Newton's second law of motion is an interesting formula that seems to be applicable to how companies are operating
F = m * a
Simply put, given the bare bone formula there are 4 different combinations:
- High mass, high acceleration
- e.g. huge disruptive companies (1,000 x 10 = 10,000)
- High mass, low acceleration,
- e.g. huge conservative companies (1,000 x 1 = 1,000)
- Low mass, high acceleration,
- e.g. small growing companies (100 x 10 = 1,000)
- Low mass, low acceleration,
- e.g. small conservative companies (100 x 1 = 100)
As companies grow there is a positive correlation in how much resources they amass. There is an undeniable strength in number, but it also creates complexity that breeds processes and standardization. By default, an ever growing company will see an overall reduced velocity as they now have to solve growing internal problems that was once safe to ignore and external problems that multiply exponentially. The baseline of their impact will still be huge, but it's purely out of their mass alone.

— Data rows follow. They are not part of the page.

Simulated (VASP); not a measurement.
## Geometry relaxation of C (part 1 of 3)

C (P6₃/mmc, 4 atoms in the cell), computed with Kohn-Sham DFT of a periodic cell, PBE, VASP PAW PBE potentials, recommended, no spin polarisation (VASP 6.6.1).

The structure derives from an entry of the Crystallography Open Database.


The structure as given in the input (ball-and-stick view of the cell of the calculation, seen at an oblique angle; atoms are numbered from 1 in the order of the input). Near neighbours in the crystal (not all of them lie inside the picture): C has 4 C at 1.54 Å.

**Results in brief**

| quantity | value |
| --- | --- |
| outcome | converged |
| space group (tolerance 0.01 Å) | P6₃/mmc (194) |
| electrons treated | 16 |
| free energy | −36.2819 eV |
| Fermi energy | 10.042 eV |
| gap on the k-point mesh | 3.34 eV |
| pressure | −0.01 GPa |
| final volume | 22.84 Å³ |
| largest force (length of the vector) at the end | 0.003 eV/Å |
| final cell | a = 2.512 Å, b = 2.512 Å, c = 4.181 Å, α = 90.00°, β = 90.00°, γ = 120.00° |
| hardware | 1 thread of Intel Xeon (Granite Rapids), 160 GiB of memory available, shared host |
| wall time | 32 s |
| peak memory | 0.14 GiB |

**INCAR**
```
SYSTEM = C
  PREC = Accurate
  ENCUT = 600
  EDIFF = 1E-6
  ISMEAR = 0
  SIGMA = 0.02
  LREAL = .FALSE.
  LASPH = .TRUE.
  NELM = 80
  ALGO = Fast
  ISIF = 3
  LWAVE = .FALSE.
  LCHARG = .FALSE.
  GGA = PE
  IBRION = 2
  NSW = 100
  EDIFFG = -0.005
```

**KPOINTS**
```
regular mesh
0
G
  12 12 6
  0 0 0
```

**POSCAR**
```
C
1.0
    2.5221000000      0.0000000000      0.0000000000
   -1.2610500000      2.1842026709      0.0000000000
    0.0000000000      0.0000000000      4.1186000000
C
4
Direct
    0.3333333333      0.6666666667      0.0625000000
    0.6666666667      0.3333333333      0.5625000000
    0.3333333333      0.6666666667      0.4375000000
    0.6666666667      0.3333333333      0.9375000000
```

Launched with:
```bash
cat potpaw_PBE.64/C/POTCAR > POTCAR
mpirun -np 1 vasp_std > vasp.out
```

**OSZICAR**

Most companies that seek high returns will definitely aim to get themselves to the first model. But given varying circumstances in reality, different strategies have to be employed that utilize either mass or acceleration factors. If a company is helmed by people who are experienced or committed in handling the processes, an increase in mass is advisable. Vice versa, it might be more useful to focus on how fast the company can move when such veterans are nonexistent.